Clarence Thomas' Questions, Part 2: The Final Flurry

Justice Clarence Thomas Asked Last In Crime Cases

Justice Clarence Thomas was sworn in to the Supreme Court on Oct. 22, 1991, and for the rest of the '90s could be counted on to chime in a few times a year (or every other year) with questions to the parties presenting their cases before him. But by the early 2000s, the questions had slowed to the point that the lawyers appearing before -- and other justices sitting on -- the late-era Rehnquist Court had little reason to expect to engage with Thomas during oral argument.

The birth of the Roberts Court brought new hope. Three times during the 2005-06 term, Thomas leaned forward and, instead of reaching for a brief per his ordinary routine, he turned on his microphone and made his concerns known. These contributions, although paltry relative to those of his colleagues, constituted an inquisitorial deluge compared to the silence streak Thomas has maintained ever since.

On Nov. 8, 2005, about a month after Chief Justice John Roberts joined the Court, Thomas broke what was then his longest stretch of quiet to telegraph his thoughts in Georgia v. Randolph. Deputy Solicitor General Michael Dreeben -- who seems to be Thomas' streak-breaking target of choice -- had been taking a drubbing from Justices John Paul Stevens, Sandra Day O'Connor, Anthony Kennedy and Ruth Bader Ginsburg over his argument that police officers may search a home when one resident has consented and the other has objected. Toward the end of Dreeben's argument, Thomas spoke up to help him out.
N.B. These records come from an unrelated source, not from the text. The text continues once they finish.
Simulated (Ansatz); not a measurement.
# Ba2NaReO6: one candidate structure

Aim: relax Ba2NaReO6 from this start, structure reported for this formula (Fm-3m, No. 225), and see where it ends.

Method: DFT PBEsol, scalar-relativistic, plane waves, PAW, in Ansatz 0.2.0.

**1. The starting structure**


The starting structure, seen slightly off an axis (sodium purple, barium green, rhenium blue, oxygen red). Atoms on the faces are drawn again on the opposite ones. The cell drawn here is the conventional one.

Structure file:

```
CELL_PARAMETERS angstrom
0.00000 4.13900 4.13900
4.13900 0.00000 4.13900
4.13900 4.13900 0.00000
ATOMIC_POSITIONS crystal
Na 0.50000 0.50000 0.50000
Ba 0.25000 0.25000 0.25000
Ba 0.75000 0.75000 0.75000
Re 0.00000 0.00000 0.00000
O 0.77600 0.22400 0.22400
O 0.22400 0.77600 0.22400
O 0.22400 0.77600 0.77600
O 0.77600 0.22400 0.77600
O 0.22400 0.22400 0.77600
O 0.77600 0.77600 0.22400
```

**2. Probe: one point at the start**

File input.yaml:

Thomas' interjection suggested that the facts of this case -- Mrs. Randolph's allowing a police officer to search the house for cocaine paraphernalia despite Mr. Randolph's refusal -- were no different than the facts of an earlier Supreme Court decision endorsing a wife's pointing police to evidence that incriminated her husband. And when Thomas Goldstein, the lawyer for Mr. Randolph, tried to say that the facts of the two cases were actually quite different, Thomas jumped in to preserve his analogy.

Ultimately, the Court agreed with Goldstein, voting 5-3 against the police. Thomas wrote his own dissent, stating that the earlier decision "squarely controls this case."

Not a month later, in Rice v. Collins, Thomas came in again at the end of an argument. Lawyer Mark Drozdowski was arguing for prisoner Steven Collins that his sentence should be thrown out because the prosecutor, despite giving a race-neutral reason for removing a black woman from the jury, had actually struck her on the basis of her race.

Drozdowski pointed out that the prosecutor had unconstitutionally cited gender as her reason for striking the other black woman from the juror pool. Together, the removal of those two jurors revealed a pattern of constitutional violations, he said. During one of Justice Kennedy's questions, Thomas, who sat next to Kennedy at the time, can be heard muttering (presumably to Justice Stephen Breyer, his longtime whisper-mate), "I don't understand those two together."

A few moments later, Thomas asked if the prosecutor's race should "make any difference" in the Court's analysis of the case. Drozdowski said that the prosecutor's race should make no difference, implying that just as the prosecutor in this case, a female, might unconstitutionally strike female jurors based on gender stereotypes, so might a black prosecutor remove black jurors based on racial stereotypes.

Thomas' question in Rice may have served to remove his confusion about Drozdowski's grouping of the two jurors together, but it didn't change his -- or his colleagues' -- ultimate determination. They upheld Collins' sentence by a unanimous vote.

At the end of January 2006, Justice Samuel Alito joined the Court. Three weeks later, he also had the good fortune of hearing a question from Thomas. In Holmes v. South Carolina, the Court considered the constitutionality of a South Carolina Supreme Court ruling that prevented Bobby Lee Holmes, a convicted rapist and murderer of an 86-year-old woman, from introducing evidence that another person may have committed the crimes. Holmes' lawyer argued that the South Carolina court had mangled its own precedent in holding that Holmes' evidence was inadmissible. Thomas at oral argument seemed to disagree.

Nevertheless, Thomas registered no dissent several months later when Alito, writing his first opinion, announced the Court's unanimous judgment in favor of Holmes. But this may not mean that Thomas' question was simply academic: It's the Court's custom for the justices all to line up behind a new justice's debut decision.

Thomas ignored that custom in 2009 when he issued a separate concurrence to Justice Sonia Sotomayor's first opinion -- although he didn't go so far as to dissent, which Justice Antonin Scalia did when Justice Elena Kagan first wrote for the Court. And because Thomas has not spoken at oral argument since shortly after Alito joined the Court, Sotomayor and Kagan, like the rest of us, have to settle for old audio recordings to hear him question from the bench.